Pivotal World Series Moments
Grimes Confounds A's
1931 World Series Game 7: Philadelphia Athletics @ St. Louis Cardinals
The Athletics trounced the Cardinals in Game 6 8-1 to give Lefty Grove his second victory in the Series and set up a Game 7 for all the marbles.
Connie Mack started George Earnshaw, the winning pitcher in Game 5. Gabby Street countered with 37-year-old Burleigh Grimes. The last spitballer allowed to ply his trade in the major leagues won Game 3 against Lefty Grove. Grimes was hurling with a battered little finger on his right hand, hurt by a line drive in Game 3.
Unknown to the public, Grimes had his side packed with ice to keep the inflammation of his appedicitis in check. As was his custom as "Old Stubblehead," Grimes didn't shave be­fore the game.
Street made a change in his lineup against righthander Earnshaw. "The Little Italian," Ernie Orsatti, a left-handed batter, replaced Chick Hafey, who was hitting just .167 for Series. Now the Cards could send five left-handed batters against "Moose" Earnshaw.
Despite Indian Summer weather and the prospect of a sensational deciding duel between two ace righthanders, only 20,805 attended the Saturday afternoon game. However, the gate receipts brought the total for the series to over a million dollars.
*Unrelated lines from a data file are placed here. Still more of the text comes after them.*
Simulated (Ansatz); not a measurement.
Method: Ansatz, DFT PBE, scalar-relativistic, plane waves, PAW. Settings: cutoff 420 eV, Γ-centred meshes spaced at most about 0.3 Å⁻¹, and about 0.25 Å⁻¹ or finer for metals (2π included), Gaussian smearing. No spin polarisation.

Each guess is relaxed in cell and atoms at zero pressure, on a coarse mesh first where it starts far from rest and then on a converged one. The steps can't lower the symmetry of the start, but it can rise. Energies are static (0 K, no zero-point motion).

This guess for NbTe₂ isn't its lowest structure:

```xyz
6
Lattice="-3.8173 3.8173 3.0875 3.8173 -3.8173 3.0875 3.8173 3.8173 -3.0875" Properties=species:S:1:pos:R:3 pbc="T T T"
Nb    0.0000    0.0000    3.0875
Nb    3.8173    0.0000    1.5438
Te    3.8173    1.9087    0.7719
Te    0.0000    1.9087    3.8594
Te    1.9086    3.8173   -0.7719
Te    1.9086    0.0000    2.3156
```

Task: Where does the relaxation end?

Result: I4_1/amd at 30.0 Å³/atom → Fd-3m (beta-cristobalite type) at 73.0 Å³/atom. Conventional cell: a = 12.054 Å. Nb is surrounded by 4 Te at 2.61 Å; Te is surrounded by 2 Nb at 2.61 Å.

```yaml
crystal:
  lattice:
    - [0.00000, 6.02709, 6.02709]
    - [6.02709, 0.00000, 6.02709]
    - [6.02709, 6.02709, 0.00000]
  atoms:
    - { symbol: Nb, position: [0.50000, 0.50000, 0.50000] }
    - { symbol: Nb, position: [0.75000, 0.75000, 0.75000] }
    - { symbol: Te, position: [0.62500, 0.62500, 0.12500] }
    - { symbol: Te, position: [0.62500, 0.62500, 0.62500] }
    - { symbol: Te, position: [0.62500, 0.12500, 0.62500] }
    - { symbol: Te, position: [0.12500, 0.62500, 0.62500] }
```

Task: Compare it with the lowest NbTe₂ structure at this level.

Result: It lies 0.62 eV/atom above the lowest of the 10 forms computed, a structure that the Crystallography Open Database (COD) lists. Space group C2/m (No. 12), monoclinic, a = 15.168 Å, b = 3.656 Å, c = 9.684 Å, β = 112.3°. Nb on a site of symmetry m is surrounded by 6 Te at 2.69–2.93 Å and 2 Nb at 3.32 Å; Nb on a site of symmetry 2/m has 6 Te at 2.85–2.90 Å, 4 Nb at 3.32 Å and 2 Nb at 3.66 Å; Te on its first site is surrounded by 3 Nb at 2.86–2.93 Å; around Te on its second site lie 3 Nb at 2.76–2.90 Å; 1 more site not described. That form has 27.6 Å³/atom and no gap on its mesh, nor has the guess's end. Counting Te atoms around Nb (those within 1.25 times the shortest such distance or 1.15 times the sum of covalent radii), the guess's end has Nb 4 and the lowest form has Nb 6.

L-R: George Earnshaw, Burleigh Grimes, Andy High, George Watkins
Cards Score Two in First
The Cardinals jumped on Earnshaw for two runs in the first. 3B Andy High and RF George Watkins whacked singles. 2B Frankie Frisch sacrificed both up a base. With CF Pepper Martin at bat, Earnshaw threw a wild pitch that scored High and moved Watkins to third. Martin then walked and stole second, sliding hands first ahead of a good throw by C Mickey Cochrane. It was his fifth theft of the Series. LF Ernie Orsatti struck out, but Cochrane dropped the ball and had to throw to first. Martin took off for home and scored on 1B Jimmie Foxx's errant peg back to the catcher. If Martin hadn't stole second, first base would have been occupied, and Orsatti wouldn't have been allowed to run to the first on the muffed third strike.
Watkins' Homer Adds Two More Runs
St. Louis doubled its lead with two more in the third. High again started the rally with a Texas League single to center. Watkins smashed a home run over the right field pavillion. It was the fourth and last hit off Earnshaw, who put goose eggs on the board through the 7th before exiting for a pinch hitter in the 8th.

L-R: Ernie Orsatti, Mickey Cochrane, Jimmie Foxx, Al Simmons
Grimes Shuts Out A's into Ninth
Meanwhile Grimes outguessed and outsmarted the A's with his spitter, yielding only five hits and no runs in the first eight innings. But he was "manifestly weary" as he took the mound in the ninth. In a move unheard of in today's baseball, Street passed up a chance to pinch-hit for him in the bottom of the 8th.
LF Al Simmons walked on a 3-and-2 pitch before Foxx fouled out to C Jimmie Wilson, who caught the ball "off a field box customer's hat." Cardinals fans thought the game was over when RF Bing Miller hit a grounder to SS Charley Gelbert. Simmons was forced at second, but Miller just barely beat Frisch's relay throw to first as the Redbirds started to gallop off the field in victory. 3B Jimmy Dykes drew a walk on a full-count pitch.
Street had lefty Bill Hallahan throwing furiously in the bullpen down the left field line but stuck with Grimes. When SS Dib Williams singled off High's glove on another 3-and-2 pitch, Street still made no change even though Burleigh was "pitching in intense pain and showing it in every gesture." Rookie Doc Cramer pinch hit for P Rube Walberg. After foul­ing off several pitches, Cramer dumped a liner into short center field to score two runs.

L-R: Jimmie Wilson, Bing Miller, Charlie Gelbert, Bill Hallahan
Hallahan Gets Last Out
When Street finally called for Hallahan to face left-handed hitting 2B Max Bishop, Grimes walked to the dugout and collapsed. Wild Bill ran the count full before Bishop flied to Martin to to bring the World Series championship back to the National League for the first time in five years.
Martin later said "the ball looked like $1500 dropping in my hands." He gave the ball to Grimes.